State educational departments have always attached great importance to the construction and sharing of high quality learning resources. Since 2003, various research and implementation projects related to resource sharing have been approved at the national level, boosting the efficiency and effectiveness of distance education resource sharing. As one of the public system construction projects under the Undergraduate Teaching Quality and Teaching Reform Project in Colleges and Universities, the Network Education E-learning Resource Center Construction Project was initiated in March 2008 by the MoE and MoF. The project aims to integrate quality network education courses and various quality e-learning resources that have been built by the state and institutions of higher education, build the relevant systems and public service platform for these resources, promote the opening and sharing of high quality e-learning resources, reduce low-quality redundant construction, provide quality instructional resources to educational institutions, teachers and students, and thus improve the quality of education. The overall goal of the project is to construct a national e-learning resource center, effectively integrate various educational resources, promote the opening and sharing of high quality e-learning resources and provide resource support for network education and lifelong learning. It serves the needs of higher education, vocational education and continuing education, and ultimately promotes a learning-oriented society. Specific goals include constructing a distributed storage and repository system with unified administration; establishing an efficient resource management and application system, connecting major learning platforms and instructional management systems, and supporting a scale of millions of users; integrating no less than 5000 courses with a data volume of 50 TB; establishing the initial mechanism and mode of resource sharing and providing resource sharing services to institutions and members of society.

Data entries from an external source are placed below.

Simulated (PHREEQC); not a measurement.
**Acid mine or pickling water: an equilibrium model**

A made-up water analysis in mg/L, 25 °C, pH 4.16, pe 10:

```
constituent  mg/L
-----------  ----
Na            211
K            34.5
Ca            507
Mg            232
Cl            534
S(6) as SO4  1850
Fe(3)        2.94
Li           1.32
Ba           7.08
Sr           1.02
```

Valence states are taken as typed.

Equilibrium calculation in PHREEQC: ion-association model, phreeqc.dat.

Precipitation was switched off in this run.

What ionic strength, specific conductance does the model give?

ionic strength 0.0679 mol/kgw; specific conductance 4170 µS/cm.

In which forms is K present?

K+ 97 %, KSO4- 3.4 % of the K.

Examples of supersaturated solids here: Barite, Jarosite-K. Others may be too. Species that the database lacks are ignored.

After the National Outline for Medium and Long-term Education Reform and Development (2010-2020) (hereinafter referred to as the Outline) was issued, many people including interim project inspection experts lauded the project's farsightedness. Based on the strategic goals for education development put forward in the Outline, from the reform of personnel training to the "overpass" of exploring lifelong learning to the enhanced use of IT in education, the project has had a special significance. The next phase of implementing the Outline revolves around two key terms: one is equal access to education, which is often reflected in the sharing of high quality educational resources (not simply teaching resources) with the public. The other is improving the quality of teaching. How to make full use of high quality resources to improve teaching quality and how to build a new quality improvement mechanism in a developing country lacking quality educational resources such as China — these are issues that will significantly determine the future development of education.

In the long run, the most fundamental goal of implementing the project is to build a national e-learning resource center, which is important in the following five aspects:

Firstly, to support the construction of degree education and non-degree education of the OUC, and provide socialized services.

Secondly, to provide resource support and services for degree education and non-degree education at local open universities and network education schools.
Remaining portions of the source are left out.